I Got My Name From Rock and Roll

Brad Lindert

I just turned on my MP3 player. I scrolled through the artists and found my Greg Brown songs. The first song to come on was “Boomtown,” which some of you might remember as the exit music from LU’s production of “Boomtown” during first term. It’s a witty little number about the new America we face. This is an uncharacteristic song; it’s got a poppy beat and some bright and shiny organ. Most of Brown’s songs lend themselves to a folksy sound with nothing but guitar for rhythm. The picture he paints takes you to the middle of nowhere, with characters like “Billy from the Hills,” who lives in “Dusty Woods” or “Down at the Mill” and acts “Wild Like a Sonny Boy.” All Brown’s songs sound like they are from a forgotten time, when a “Brand New ’64 Dodge” was as modern as it got. Greg Brown is an immense talent who rivals Bob Dylan and Tom Waits. But his sound is completely his own.
When Greg arrives at the chapel this Saturday I’ll be sitting in the front row, singing along to the few songs I know. Sadly, I only have three of his twenty-something albums – the back hills bluegrass of “Slant 6 Mind,” the sweet quiet folk of “Further In,” and the eclectic masterpiece “The Poet Game” – so I won’t recognize a majority of the songs, but I will no doubt enjoy the show.
I first saw Brown live when he toured with Ani DiFranco and Gillian Welch in 2000. Like the rest of my friends, I went to see Ani. But I came away that night mostly in awe of the low-voiced growling of Greg Brown. He looked like a man who had just come in from a day of fishing, but he sang such amazing love songs that you couldn’t help but be enchanted by this rural-Iowa singer.
But after all this is said, why was Greg Brown chosen to head up the Earth Day concert? Well, most of his songs deal with the love of nature and paint modern life in a not-so-lovely light. In “Whatever It Was” he sings, “Can’t go to the country – the country isn’t there / It got chopped up and mortgaged and vanished in thin air / It’s a paint-by-number and it costs a million bucks down at the pawn / I was looking for what I loved, whatever it was, is gone.”

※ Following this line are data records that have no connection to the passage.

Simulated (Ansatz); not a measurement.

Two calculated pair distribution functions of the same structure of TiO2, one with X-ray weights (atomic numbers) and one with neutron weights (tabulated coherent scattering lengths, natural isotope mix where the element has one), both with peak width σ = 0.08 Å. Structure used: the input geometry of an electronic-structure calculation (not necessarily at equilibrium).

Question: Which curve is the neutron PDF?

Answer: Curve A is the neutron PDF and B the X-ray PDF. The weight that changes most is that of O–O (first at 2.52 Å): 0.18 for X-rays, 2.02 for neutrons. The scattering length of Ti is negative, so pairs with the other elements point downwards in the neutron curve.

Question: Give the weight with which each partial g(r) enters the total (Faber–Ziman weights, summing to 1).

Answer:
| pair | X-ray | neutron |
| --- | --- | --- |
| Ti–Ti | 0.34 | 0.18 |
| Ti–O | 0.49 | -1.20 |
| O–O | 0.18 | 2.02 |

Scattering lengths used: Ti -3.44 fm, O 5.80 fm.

So after you spend the morning outside taking in the Earth Day festivities, come inside to the chapel and listen to an American poet. A poet who was raised in the Midwest and who will bring you farther into the woods than most people would nowadays. So far into the woods that your cell phones will stop working. Once there, you’ll kick off your shoes and dance like Greg does – “just kind of jump around and grin.” You can’t help but dance when you listen to him, so be ready to do a barefoot dance on the chapel floor.